Tuesday, March 01, 2005

Tricky exercise equipment

I have been aware of this problem since I started weightlifting. The numbers or masses on nautilus or other lever operated weight machines, as opposed to free weights, might only be estimates. I found today that the numbers given on other exercise equipment might also be questionable. Hell, are just plain wrong.

When I was serious about fitness and weight lifting I managed to benchpress 175 pounds, about 80 kg. In early February, I started going to a health club for the first time in many years. Imagine my surprise when I quickly got to the point of benching 80kgs. Indeed, just recently I started doing two sets of 8 X 90kg - pretty much my own mass. I just rationalized it as "I've reached my mature strength", whatever that is; I'm sure I've heard people say that before.

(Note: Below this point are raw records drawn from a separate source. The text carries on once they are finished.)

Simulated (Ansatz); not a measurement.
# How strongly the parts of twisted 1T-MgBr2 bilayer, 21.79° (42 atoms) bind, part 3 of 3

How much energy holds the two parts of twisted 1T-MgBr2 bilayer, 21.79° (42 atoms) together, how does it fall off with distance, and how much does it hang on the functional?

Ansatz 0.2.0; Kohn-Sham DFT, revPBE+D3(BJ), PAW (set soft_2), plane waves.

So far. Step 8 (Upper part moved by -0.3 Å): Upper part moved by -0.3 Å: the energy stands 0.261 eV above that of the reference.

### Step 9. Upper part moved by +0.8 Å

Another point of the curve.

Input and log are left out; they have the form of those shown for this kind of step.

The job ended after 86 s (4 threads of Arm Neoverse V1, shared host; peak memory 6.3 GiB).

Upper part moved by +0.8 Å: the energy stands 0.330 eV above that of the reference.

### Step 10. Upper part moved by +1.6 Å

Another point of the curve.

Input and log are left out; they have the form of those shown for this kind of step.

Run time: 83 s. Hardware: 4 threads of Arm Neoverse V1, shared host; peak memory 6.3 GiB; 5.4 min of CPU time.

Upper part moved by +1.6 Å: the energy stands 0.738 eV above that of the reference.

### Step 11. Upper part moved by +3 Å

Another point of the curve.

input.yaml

Late last week though, I had a real breakthrough in my running but it ended up smashing my self-delusions. Last week, I started running 40 minutes on the running machine. I maintained a moderate pace through a long warmup because I had previously over exerted in the first ten minutes and had to stop. Anyway, after 15 minutes, I started increasing my pace. Because I had a long warmup and was ready to race, 16km/hr felt as easy as 10km/hr, even over several minutes. WRONG!

On today's run, I noticed that my feet seemed to stick a little when they first impacted the treadmill belt. Maybe because I weigh almost twice what most Korean users weigh, I was bottoming out on the track and slowing the belt down. 16km/hr felt like 10km/hr because it was the same.

When I ran on the edge of the belt, it quickly reached full speed and I found that 16km/hr is pretty darn fast- for me, anyway.

I've never had good balance. I could run on the edge of the track but it wasn't easy and twice I stepped on the running board and only luckily managed to avoid some wild pratfall. I will try a different machine next time and maybe work on my balance.

So now, I don't know how much I'm lifting, nor how fast I'm going, but I can say that I am improving, just how much exactly is the mystery.